“President Obama represents the last lap of this unfinished race” to achieve equality, said the Rev. Jesse Jackson, who was near King on the day he was slain in Memphis.
The Obama-King moment is already imbued with a palpable resonance. “It is all so very deep to me,” said Clarence B. Jones, who in 1963 helped King draft his luminous “I Have a Dream” speech that he delivered from the steps of the Lincoln Memorial, opposite the Mall from the Capitol, where Obama will deliver his second inaugural address.
In the days leading up to the inauguration, Jones found himself in the throes of writing a letter to the president. “I’m going to ask him, ‘If you could just pause during your speech on Inauguration Day and look at the Lincoln Memorial, and then in the direction of the King Memorial, and say as you are taking the oath of office, “Martin, this one’s for you,” ’ ” he said.
Jones imagines that Obama might be more than a little introspective Monday. “It is magical,” he says of the confluence of events.
King: A guiding light
Nearly 45 after his death, King remains the lodestar when it comes to the great political causes launched in the United States.
It was his nonviolence movement, sweeping across the country in the late 1950s and early 1960s, that helped bring about passage of the 1964 Civil Rights Bill and 1965 Voting Rights Act, both of which began toppling the legal roadblocks that had inhibited black progress in the nation for so long.
Early in his presidential quest, Obama went to lengths to honor both the rhetorical and geographical landscapes of King’s life and legacy.
Just weeks after he announced his first presidential run in 2007, then-Sen. Barack Obama ventured to the Brown Chapel in Selma, Ala.
In the annals of black history, Selma is unforgettable.
The church is where King in 1965 addressed civil rights groups that were working to register black voters. Their efforts were met with attacks by the Ku Klux Klan and actions by local law enforcement. King called it a “symbol of bitter-end resistance to the civil rights movement in the Deep South.”

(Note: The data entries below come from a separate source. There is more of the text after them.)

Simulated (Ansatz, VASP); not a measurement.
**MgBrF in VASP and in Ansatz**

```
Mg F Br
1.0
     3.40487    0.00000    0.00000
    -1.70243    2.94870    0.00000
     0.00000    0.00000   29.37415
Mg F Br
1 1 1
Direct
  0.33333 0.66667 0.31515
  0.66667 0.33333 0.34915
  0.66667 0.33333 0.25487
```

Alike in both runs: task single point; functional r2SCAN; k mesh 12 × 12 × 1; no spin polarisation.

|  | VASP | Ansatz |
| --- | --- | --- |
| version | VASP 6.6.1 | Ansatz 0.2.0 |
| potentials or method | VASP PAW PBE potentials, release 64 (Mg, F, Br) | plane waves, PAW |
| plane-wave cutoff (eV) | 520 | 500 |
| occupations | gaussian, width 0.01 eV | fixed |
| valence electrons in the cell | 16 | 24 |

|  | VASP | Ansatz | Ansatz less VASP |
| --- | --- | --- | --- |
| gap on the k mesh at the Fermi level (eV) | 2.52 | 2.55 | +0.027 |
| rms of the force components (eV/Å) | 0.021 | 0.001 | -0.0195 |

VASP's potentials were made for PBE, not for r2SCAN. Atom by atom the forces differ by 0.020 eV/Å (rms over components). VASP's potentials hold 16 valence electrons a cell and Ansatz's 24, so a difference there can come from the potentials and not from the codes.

On March 7, 1965, about 600 civil rights protesters — men, women and children — staged a march in Selma. They were viciously beaten and bloodied by Alabama state troopers. Some of the footage — ghastly and shocking — was shown on national television. It would come to be known as “Bloody Sunday.”
In 2007, standing inside Brown Chapel, Obama looked out across a congregation that included veterans of Bloody Sunday: “My very existence might not have been possible had it not been for some of the folks here today. . . . You see, my grandfather was a cook to the British in Kenya. Grew up in a small village, and all his life, that’s all he was — a cook and a houseboy. And that’s what they called him, even when he was 60 years old. They called him a houseboy. They wouldn’t call him by his last name. Call him by his first name. Sound familiar?”